Event planners typically have a fixed budget and a high client satisfaction expectation, so they will often pay much MORE for the right venue rather than try to save money.
Discount Clients who are trying to save money first and pay attention to the quality of the event second are the cheapskates who started with an inadequate budget and often exhibit the most entitled behavior. They think you should bend over backwards to earn the “fortune” they’ve spent on your place…while you think they should be immeasurably grateful for giving them a discount on your already-reasonably-priced venue. This is an expectations-disconnect you will NOT be able to reconcile. You DO NOT want them in your space!
CHEAP CLIENTS = DISASTER
Ok, anyway, you didn’t answer my question. And the reason I brought prices down was because all the premium dates and times have been booked. Since I can’t fine tune individual days, I am adjusting as the spaces fill up. This is my workaround. Unless you have a better idea, all the days I’m offering at a lower rate are the weekdays that haven’t filled up. It would be one thing to have a premium weekend rate, which I do, but these holidays are on weekdays. NYE is on a Tuesday. That is a premium date. Friday, December 6th is a great day for a holiday party. Friday November 29th isn’t. So I lowered prices to weekday rates and made the weekends add-ons so that people can see it immediately, not with a back and forth email situation.
Lowering weekday rates is wonderful to drive business. Keep in mind what @Christopher_D mentioned that cheap clients are a disaster and they want too much!
@Diana_A – There’s no way to programmatically do what you’re asking.
One way that I offer discounts without cutting my rental rate (which I agree brings in undesirable renters) is to offer certain add-ons at a “special holiday rate” or for free. For photo/film shoots, I throw in equipment that I usually charge for. For events, I offer use of an office area that’s usually additional or decorative uplighting packages.
I edit the location description to include these deals so that people read it right away. I also include this info in my initial response message to inquiries.
Included in my initial message is mention that they’re saving $XX.XX so that they feel like they’re getting a deal when really they’re just getting stuff for free that doesn’t cost me anything to give away.

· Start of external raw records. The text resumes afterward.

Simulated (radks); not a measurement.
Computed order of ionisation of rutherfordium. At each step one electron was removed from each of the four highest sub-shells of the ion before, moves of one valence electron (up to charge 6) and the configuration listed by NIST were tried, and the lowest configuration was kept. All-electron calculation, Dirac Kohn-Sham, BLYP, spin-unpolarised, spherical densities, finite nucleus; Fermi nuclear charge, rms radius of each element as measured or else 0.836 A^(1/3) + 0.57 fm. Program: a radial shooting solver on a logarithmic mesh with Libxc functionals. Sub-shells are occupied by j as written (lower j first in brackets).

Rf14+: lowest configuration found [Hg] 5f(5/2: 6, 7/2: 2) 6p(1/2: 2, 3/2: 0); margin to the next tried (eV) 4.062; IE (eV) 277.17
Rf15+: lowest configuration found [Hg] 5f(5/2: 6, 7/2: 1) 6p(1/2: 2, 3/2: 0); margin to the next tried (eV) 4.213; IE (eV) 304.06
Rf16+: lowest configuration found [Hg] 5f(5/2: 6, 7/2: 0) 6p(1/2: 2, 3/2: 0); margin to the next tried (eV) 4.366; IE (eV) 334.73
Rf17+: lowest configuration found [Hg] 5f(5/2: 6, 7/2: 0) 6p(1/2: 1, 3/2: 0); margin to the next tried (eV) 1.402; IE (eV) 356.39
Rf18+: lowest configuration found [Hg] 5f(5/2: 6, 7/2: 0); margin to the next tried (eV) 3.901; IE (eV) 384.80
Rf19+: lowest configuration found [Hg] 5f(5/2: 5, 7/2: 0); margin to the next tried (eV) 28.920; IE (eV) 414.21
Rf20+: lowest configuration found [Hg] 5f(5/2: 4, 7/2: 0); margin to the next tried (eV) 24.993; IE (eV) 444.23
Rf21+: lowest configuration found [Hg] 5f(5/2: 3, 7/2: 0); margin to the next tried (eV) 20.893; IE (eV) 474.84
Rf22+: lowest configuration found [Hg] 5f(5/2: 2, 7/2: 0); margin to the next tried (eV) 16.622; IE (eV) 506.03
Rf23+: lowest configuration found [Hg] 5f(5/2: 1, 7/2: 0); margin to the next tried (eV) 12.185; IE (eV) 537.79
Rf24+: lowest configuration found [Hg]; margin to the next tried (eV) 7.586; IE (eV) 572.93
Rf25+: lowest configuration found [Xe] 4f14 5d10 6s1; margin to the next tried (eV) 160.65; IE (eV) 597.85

Good advice. Unfortunately, I don’t have anything I can throw in for “free”. My add-ons are catering packages and weekend premiums. My venue isn’t only an event space, it’s a full time bar/gallery so I use Peerspace to fill in days that are not high foot traffic. If there was just one more option for “holiday pricing” I would think that would solve it. There could be a checkbox where you indicate it’s a holiday and it triggers holiday pricing. We’re not open Thanksgiving, Xmas, etc… but if someone wants to pay me a premium, I can guarantee I’ll get the place open and staffed.
I asked this back in March/April and am now struggling with multiple people inquiring for a Tuesday - NYE - at my reduced weekday rate and not reading the body of the description of the listing where I stated that NYE is 2x’s the hourly rate. I have had three inquiries balk at the premium rate and not follow through because they spent time using the drop down calculator and saw a price that they were comfortable with. I thought about putting it in Add-Ons but I don’t think that will work either because people skip that if they don’t want any “Add-Ons”.
This is additional feedback on this topic.
Hi Diana, it is definitely frustrating that people don’t read. I host a lot of parties, but I have not hosted NYE yet. I get inquiries but typically pass, as there is plenty of potential for problems. It’s one night where the amateurs love to over-consume, and I don’t need that. And I like to have people out of the space by midnight to help ensure they don’t disturb my neighbors.
I especially would not book anyone at a low rate, as any group of knuckleheads can scape together a few hundred dollars to cut loose in somebody else’s space. But even at a premium fee you can get troublemakers, so as always, it’s all about getting a feel for the people and figuring out if you can trust them to behave.
One option would be to put your note about the NYE rate at the very beginning of your listing description. And instead of saying 2x, state the actual dollar amount. Something like:
NOTE: The New Year’s Eve rental rate is $250 per hour, with a 5-hour minimum.
Naturally, insert the values that work for you, and good luck!
Thanks Brad, I’m in a part of town that is “party central” so I am open on NYE either way. Private parties are usually the way to go for me because the general public is a total mess and I can’t close because it’s my top income generator for the year.
I put my NYE info at the top in CAPS hoping it would work but even people who have used Peerspace regularly, like the guy I just had a meeting with, rely on the drop down calculations for their information. And then when I clarify I get rejections. I don’t want to get stuck with having to open to the public again and this is where this is headed because everyone is making their decisions this weekend.
I’m pretty frustrated that Peerspace hasn’t been able to adjust this and not sure it’s the right platform for me because now I have people inquiring and receiving different information than I would have given them directly. And if I block that night out so I can field inquiries internally, anyone who is familiar with the platform is going to assume I’m already booked. I’m also going to lose anyone doing a basic Google search for event spaces because they may be directed to Peerspace and they may not bother to email me.
I was scolded in the community for having “low rates” and undercutting the process but I charge what I charge on Tuesdays. It’s fairly standard for a Tuesday here. I’m not going to make all my Tuesdays the premium NYE rate to avoid this because then I’ll lose my Tuesday possibilities too.
I’m really at a loss and this is creating a lot of confusion that I was hoping someone would address. I presume the same thing is going to happen next year or any year NYE falls on a weeknight. I’m probably in the minority here. I’d love to hear other people’s input who are in a similar situation.
That is frustrating Diana. It is interesting how we each have such varied spaces in unique circumstances. Would you mind sharing the link to your listing here?
It has been such a help that Peerspace has added the ability to adjust fees automatically by day, time of day, and number of attendees. If more people can weigh in and stress its importance, hopefully Peerspace can make holiday pricing a priority (holidays, or any user-specified premium date).